In response to a post by William Briggs at:
I got to thinking about the so-called “precautionary principle.” The precautionary principle is one of the most common fallback positions advanced in support of the idea that we should pursue (mandatorily or otherwise) dramatic cuts in greenhouse gas (GHG) emissions, even if there is a question about the underlying science. I posted the following comments on Brigg’s thread and decided to repost here, because I think this is an issue that is important for everyone to understand. My comments, as previously posted, follow:
I’m not sure the precautionary principle is a helpful idea, even in principle. Most in the CAGW camp who state that they are relying on the precautionary principle simply don’t understand it. There is even a very popular video on YouTube that makes the explicit argument that we don’t need to know the underlying science or settle the debate, because the precautionary principle mandates that we should act to reduce GHS’s in any event. However, what is misunderstood is that the very application of the precautionary principle requires that we make some conclusion in advance about the possible underlying outcomes.

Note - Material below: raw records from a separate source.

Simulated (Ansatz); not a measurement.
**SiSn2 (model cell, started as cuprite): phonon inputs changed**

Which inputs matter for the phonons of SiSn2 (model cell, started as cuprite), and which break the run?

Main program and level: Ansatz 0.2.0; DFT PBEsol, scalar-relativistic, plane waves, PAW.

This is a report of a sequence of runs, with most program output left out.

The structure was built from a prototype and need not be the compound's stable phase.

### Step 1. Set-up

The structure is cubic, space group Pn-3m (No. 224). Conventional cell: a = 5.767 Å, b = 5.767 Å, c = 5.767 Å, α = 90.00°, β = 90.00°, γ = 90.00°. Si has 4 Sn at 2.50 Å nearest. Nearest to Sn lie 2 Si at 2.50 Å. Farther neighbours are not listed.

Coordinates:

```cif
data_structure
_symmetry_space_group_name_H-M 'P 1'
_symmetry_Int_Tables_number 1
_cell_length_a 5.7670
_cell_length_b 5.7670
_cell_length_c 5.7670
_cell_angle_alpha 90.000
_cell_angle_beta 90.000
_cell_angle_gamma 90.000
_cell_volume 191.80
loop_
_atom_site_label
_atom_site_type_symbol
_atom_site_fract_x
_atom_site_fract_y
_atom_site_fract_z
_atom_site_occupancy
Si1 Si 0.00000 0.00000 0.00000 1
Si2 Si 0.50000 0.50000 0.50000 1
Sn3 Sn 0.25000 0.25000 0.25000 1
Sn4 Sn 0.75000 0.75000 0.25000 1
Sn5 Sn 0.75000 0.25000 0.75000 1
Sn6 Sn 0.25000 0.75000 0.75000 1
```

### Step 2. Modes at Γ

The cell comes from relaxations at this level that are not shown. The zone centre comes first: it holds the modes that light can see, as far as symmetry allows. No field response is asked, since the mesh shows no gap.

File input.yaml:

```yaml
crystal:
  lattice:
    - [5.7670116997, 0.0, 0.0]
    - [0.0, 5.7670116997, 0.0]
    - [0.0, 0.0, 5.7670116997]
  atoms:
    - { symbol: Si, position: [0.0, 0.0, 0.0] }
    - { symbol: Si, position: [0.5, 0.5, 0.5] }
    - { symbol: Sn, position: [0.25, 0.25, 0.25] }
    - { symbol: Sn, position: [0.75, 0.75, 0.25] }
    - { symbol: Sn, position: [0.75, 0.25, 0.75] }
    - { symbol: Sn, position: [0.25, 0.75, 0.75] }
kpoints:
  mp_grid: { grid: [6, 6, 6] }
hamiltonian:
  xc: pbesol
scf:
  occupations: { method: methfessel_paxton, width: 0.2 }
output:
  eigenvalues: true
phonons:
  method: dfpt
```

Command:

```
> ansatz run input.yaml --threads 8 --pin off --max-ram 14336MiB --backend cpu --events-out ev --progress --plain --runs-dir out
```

Specifically, many CAGW advocates seem to think that the possible outcomes (broadly speaking) are (i) catastrophic natural disasters and untold suffering, versus (ii) a relatively small up-front pain in the form of additional taxes (or if they are really putting on a positive spin, no negative at all, as it is couched in terms of “creating new green jobs” or “stimulating” the economy). Given this view of the possible outcomes, one might indeed come to the conclusion that we should act quickly to reduce GHG’s under the “precautionary principle.”
However, many climate realists would argue that the possible outcomes are (i) minor nuisance warming, or potentially even beneficial warming, versus (ii) massive tax increases and significant wealth distribution to traders and brokers (or if they are really putting on a negative spin, crippling economic results). Given this view of the possible outcomes, the “precautionary principle” would dictate that we should definitely not act to reduce GHG’s. (Some realists would argue, as does Briggs, for further study, but this call for additional research is simply the application of a further risk/benefit analysis ($ spent on further research, versus expected benefits of the research).)
The bottom line is that it is impossible to apply the precautionary principle in any logical fashion without first grappling with the thorny and challenging questions of what the potential outcomes are and what the real costs and benefits are of specific approaches.
I’m just talking so far about a simple view of the ultimate outcomes (which is the way I have typically seen CAGW advocates use the precautionary principle argument), and I am ignoring the fact that the probability of any particular outcome would also have to be taken into account in determining what action the precautionary principle dictates.
The fact is that even with this wonderful “precautionary principle” we are still right back to where we started in the first place: we need to determine, on a substantive, scientific basis, what the potential outcomes are and what can and should, if anything, be done about it.